Following a period of relative calm in the public markets since the global financial crisis, the industry has seen significant changes recently, with a deflationary environment, new patterns in volatility, and questions about if and when interest rates should rise (and rise again). This panel discussion, held at QuantMinds Americas, tackled some of the key questions about quant research, investment strategies, and emerging technologies that support and influence firm-level investment activities and market dynamics.
Aymeric Kalife, Associate Professor, Paris Dauphine University
Gregory Pelts, Quant, Wells Fargo
Ben Bowler, Managing Director and Global Head of Equity Derivatives Research, BAML
Murad Nayal, Managing Director, Global Head of Risk Informatics, Goldman Sachs
Rahim Esmailzadeh, Head of Portfolio Analytics, Magnetar Capital
Outlier events: handling the knowns and the unknowns
For any quant firm, in-house research is critically important for strategy development while advances in tools, methodologies, and the underlying data generation process will have an impact on the directions and opportunities that emerge. Since the GFC, we have observed an increase in local volatility risk and rising fragility in markets, with some unstable characteristics, where the markets may be sitting in a fairly tranquil state and then suddenly experience sharp drawdowns, flash crashes, or so-called tantrums (e.g. the taper tantrum – which implies the kind of volatility sometimes exhibited by toddlers!). In 2018, outlier events developed with four times the frequency seen prior to 2008 and those disturbances occurred across a range of asset classes. Thus, the climate for investment and risk management is presenting substantial challenges for modelling and building profitable quantitative strategies.
As part of the answer to those challenges, quants building models to address market and liquidity risk are also looking at suitable applications for machine learning projects. ML may be of use in trying to create better forecasting models, for example, offering insights on regime changes and capturing the dynamics effectively. They are also looking at ML in terms of processing mechanisms, where automation may be possible for tasks focused on model choices, feature selection, and calibration. While the technological advances are exciting, it is important to stay grounded in the practical world. We are reminded that a good model is a consistent model that can be implemented efficiently; it should not take two days to produce a price in a derivative model, for example. Nevertheless, the promise of emerging tools and technologies is always alluring; naturally quants will continue to evaluate and employ what they have to offer.

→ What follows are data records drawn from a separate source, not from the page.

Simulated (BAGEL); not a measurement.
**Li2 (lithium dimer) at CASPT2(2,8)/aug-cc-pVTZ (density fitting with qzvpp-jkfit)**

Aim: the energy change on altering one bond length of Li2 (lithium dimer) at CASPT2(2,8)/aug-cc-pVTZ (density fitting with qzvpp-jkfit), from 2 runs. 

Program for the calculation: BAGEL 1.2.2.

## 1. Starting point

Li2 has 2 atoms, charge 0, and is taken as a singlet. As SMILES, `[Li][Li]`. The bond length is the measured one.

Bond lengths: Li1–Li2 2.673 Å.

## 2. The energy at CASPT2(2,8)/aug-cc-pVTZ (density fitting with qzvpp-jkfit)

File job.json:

System dynamics – what we do influences others
If we consider research initiatives, strategy deployment, and feedback loops, we find that some of the trends in quant finance become self-fulfilling prophecies. We should be more conscious of the fact that we often pave the way for trends that others will follow. One of the differences between quant finance and traditional sciences is that in the other domains, researchers would not claim to have solved a problem that was actually still an open question. In finance, however, trades must take place and even if quants or the traders themselves know that a pricing mechanism is flawed, for example, that will not stop the flows. As a corollary to that, the development of models may lead to new products and their availability will change the investor behaviour – there are impacts in the market both short and long term. ETFs are a good example of radical change over time, bringing the active-passive debate to the forefront and opening up new forms of investing, hedging, and risk mitigation.
Machine learning and data science are also shaping the environment and trading behaviours of the future. One area in particular is the effort to bring quantitative techniques, ML, and data-driven analysis into other asset classes, from credit to private equity, where both traditional and alternative data sets may provide fresh insights. Furthermore, it is recognised that the masses of data generated by investment firms are valuable in themselves – we should think not only about the data sets being offered by a growing array of vendors, but also about the data sets produced through a firm’s daily activities in the markets – this is also a competitive asset.
With data science, more generally, the problem is to identify the most promising opportunities because a great deal of data has not been captured, modelled, or used properly to date. Credit score data, for example, contains many factors that are embedded in the informational universe, but are difficult to extract and pull into the credit decision process. There are many other areas where much more data is now available, including customer behaviour, social media transaction, supply chain, and geospatial data. But it requires structure and coherent modelling before it can be leveraged properly.
Liquidity, fragility, and alpha generation
Pulling back to look at the broader market, liquidity is a major topic for research and discussion and comes in many flavors. In some cases, the focus is on illiquid instruments, where the market is not very active; here the depth, frequency, and range of fresh pricing data is limited. In such cases, we cannot build good models based on prices or trading volumes. However, we can look at other instruments with appropriate characteristics, develop approaches to detecting similarities, and build models that translate from one to the other.
Whether we are looking at liquid or illiquid markets, the real question is, “How much alpha is left?” This has been a very tough environment for alpha generation, as the substantial outflows from hedge funds have indicated in recent years. Yet, we cannot always pinpoint a lack of sophistication, or use of the wrong models in cases of failure; alpha starvation is present in the entire financial system due to heavy regulation, central bank policies, and massive crowding into the same strategies. As we have seen before, when certain strategies stop working, everyone tends to pull out around the same time.
So, as quants continue their research on specific assets and strategies, they should keep in mind the vast investment universe as well: what is the pool of alpha that we are all competing for? How is that pool ebbing and flowing, and how should we deal with it? In part, we can reflect on trends in technology. With high frequency trading over the past decade, it became an arms race in hardware, operating systems, and networks – right down to the connectors and routers – to go faster than everyone else. These days, such technology is cheaper and has become more normal across the industry. The new arms race is centered on data acquisition and analysis – and even though many players may enter, there will still be a competitive advantage for a few firms that truly get it right, along with having the size, ability to invest, and pockets deep enough to pay all of the data vendors.
Finally, comes the question of fees. As hedge funds, for example, have come under pressure both on alpha generation and fees, there has been a big push to take traditional hedge fund strategies and systematize them. There are also opportunities to apply the same methods to other asset classes. Whether the machines can really come to the rescue in these or other areas of investment remains to be seen, but quant researchers will be among the first to find out.